Three environmental groups, along with several private citizens from Moose Pass, filed a lawsuit Tuesday in federal district court challenging a U.S. Forest Service permit that would expand the area available to heli-skiing in the Chugach National Forest.
Among other things, the lawsuit alleges that the Forest Service failed to adequately address impacts to local communities and wildlife.
"We think they didn't do their analysis properly," said Rick Smeriglio, a Moose Pass resident who is involved in the suit.
In September, the Forest Service announced it had made the decision to grant Chugach Powder Guides, a Girdwood-based backcountry ski company that brings skiers into the mountains via helicopter, a five-year permit to operate on roughly 160,000 acres through 2010, as well as a conditional one-year permit to operate on approximately 100,000 additional acres.
According to Rebecca Talbott, a public affairs officer with the Chugach National Forest, the company already operates in the 160,000 acre area. The permit in question would open up the new areas for one-year "exploratory" operations.
Talbott said the Forest Service had not yet seen the lawsuit, nor could the service comment on any pending litigation.
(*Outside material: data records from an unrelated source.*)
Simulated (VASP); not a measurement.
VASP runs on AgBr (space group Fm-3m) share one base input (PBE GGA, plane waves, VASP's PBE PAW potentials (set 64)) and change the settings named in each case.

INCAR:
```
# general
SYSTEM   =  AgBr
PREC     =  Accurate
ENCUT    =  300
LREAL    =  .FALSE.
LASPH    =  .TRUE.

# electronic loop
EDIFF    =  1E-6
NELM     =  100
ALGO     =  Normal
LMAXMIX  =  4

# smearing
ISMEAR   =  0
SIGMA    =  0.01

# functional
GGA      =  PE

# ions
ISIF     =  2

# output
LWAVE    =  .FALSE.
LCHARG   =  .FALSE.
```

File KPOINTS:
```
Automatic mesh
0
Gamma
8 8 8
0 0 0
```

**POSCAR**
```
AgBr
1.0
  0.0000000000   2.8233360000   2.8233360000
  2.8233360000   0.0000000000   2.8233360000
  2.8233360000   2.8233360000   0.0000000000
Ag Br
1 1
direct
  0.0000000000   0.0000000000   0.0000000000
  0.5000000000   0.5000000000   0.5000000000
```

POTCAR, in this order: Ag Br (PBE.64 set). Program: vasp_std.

Many Moose Pass residents and environmental groups contend that by increasing the amount of helicopters operating in the area, wildlife and humans will be disturbed.
The new permit also would allow Chugach Powder Guides to increase the number of staging areas it uses in the forest from three to six.
On Tuesday, Chugach Powder Guides business manager Chris Owens said he wasn't surprised a lawsuit had been filed.
"We knew this was coming," Owens said.
Owens said he's disappointed because his company went through a long and difficult permitting process that included ample time for public comment, environmental analysis and input from stakeholder groups.
"The Forest Service has been through an extremely difficult time trying to balance everybody's needs and I think they've done a great job," he said.
Smeriglio said he's not convinced the Forest Service considered the feelings of locals, noting a petition with 125 signatures roughly the entire population of Moose Pass wasn't taken into account by the Forest Service.
"I think they ignored us," he said.
He said he's not against Chugach Powder Guides doing business in the mountains he just feels as if the process was flawed and all issues not taken into account.
"We're not trying to shut anybody down," he said. "We just want some balance."
Owens said the public process was followed and contends his operation doesn't have nearly the impact its opponents claim.
"The truth of the matter is they're not going to see us or hear us," he said.